Hi, this is Chris! from Dr. Boncella’s class! Very nice article, your nifty trick made a great movement towards your main goal! Nice usage of logistic regression, thank you for sharing this!
Hello, my name is Diana Martinez-Ponce. I am another student from Dr. Boncella's Data Mining class. When you talked about the confusion matrix, it was a great way to explain it. I was always a bit confused with them but I get it better now. I have heard about QGIS and so I liked reading on how you used it. I was wondering if you had good resources in order to learn QGIS? Thanks ,
Hi! My name is Nilam Dangi and I am a student in Dr. Boncella's Data Mining and Modelling class at Washburn University. I thoroughly enjoyed reading your article and found this article to be really informative. After reading this article, it made more sense about Logistic Regression and Naive Bayes analysis that we are doing in the class. Thank you for the information!
Hello, I am Sangya Yogi, one of the students from Dr. Boncella's Data Mining and Modeling class at Washburn University. I really enjoyed your article. It was thorough and informative. The use QGIS in the post was quite interesting to me as it definitely makes the visualization more effective. I was also curious what other violations do you recommend to use into the model to improve the model’s accuracy? Thank you!
Hi Sangya - if you look at the Excel file linked on this page, you can get more info about the types of Building Violations that NYC tracks: https://data.cityofnewyork.us/Housing-Development/DOB-Violations/3h2n-5cm9 C-Construction, UB-Unsafe Buildings, and Local Law 11/Facade violations could all be good options!
Hi ! My name is Simon and I am a student in Dr. Boncella's Data Mining and Modeling class at Washburn University. I enjoyed reading your post and loved your simple, yet detailed, information of the process you followed. The initial steps taken to make the dataset ready for analysis using pandas reminded me of the Data Discovery and Management class I took last semester. Your work made me think about a possible research topic- the severity of the emergencies, where factors like the average age of buildings in the boroughs could be used to make the prediction. Also, what do think about the use of Power BI in visualizing your findings in a bubble map? I found your post really interesting and informative. Thank you !

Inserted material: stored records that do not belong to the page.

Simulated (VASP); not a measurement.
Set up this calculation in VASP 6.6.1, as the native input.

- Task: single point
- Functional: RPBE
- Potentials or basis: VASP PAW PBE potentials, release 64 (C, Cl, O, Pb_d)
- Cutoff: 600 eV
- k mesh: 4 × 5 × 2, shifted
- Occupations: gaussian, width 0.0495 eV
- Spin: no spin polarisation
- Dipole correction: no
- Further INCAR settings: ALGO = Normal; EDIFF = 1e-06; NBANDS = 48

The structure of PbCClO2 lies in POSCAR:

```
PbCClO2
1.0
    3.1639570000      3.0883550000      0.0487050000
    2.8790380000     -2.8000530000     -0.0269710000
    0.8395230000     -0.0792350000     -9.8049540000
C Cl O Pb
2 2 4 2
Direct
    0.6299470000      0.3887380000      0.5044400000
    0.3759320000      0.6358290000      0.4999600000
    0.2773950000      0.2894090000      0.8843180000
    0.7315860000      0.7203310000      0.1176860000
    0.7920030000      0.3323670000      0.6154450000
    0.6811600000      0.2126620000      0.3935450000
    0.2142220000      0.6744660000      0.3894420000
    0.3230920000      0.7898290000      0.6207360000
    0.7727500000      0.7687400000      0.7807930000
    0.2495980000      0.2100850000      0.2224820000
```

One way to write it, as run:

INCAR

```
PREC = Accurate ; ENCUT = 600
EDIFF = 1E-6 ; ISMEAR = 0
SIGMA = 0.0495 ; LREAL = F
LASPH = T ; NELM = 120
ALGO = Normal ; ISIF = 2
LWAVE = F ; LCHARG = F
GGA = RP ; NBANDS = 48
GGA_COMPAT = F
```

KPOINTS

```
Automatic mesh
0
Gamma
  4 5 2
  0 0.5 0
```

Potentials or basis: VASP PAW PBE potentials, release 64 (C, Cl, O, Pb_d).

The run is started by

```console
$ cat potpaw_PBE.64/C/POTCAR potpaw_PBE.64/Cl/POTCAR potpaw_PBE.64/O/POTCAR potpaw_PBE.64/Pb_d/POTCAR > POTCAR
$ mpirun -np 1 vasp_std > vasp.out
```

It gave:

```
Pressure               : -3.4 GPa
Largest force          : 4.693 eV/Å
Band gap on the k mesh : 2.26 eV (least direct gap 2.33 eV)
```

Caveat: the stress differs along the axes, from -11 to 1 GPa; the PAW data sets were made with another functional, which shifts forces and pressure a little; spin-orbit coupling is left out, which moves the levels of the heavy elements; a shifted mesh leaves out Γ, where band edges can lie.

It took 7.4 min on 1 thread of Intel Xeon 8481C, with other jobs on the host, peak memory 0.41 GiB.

Hi Simon, so glad you liked the piece. That sounds like an awesome research idea and next step. I've never actually used Power BI before, but it sounds like it could be a cool way to pull in and visualize data from a bunch of different sources: maybe NYC municipal data, 311 complaints, tax records, etc. If you end up exploring the severity of emergency/building age idea, I'd love to hear about it!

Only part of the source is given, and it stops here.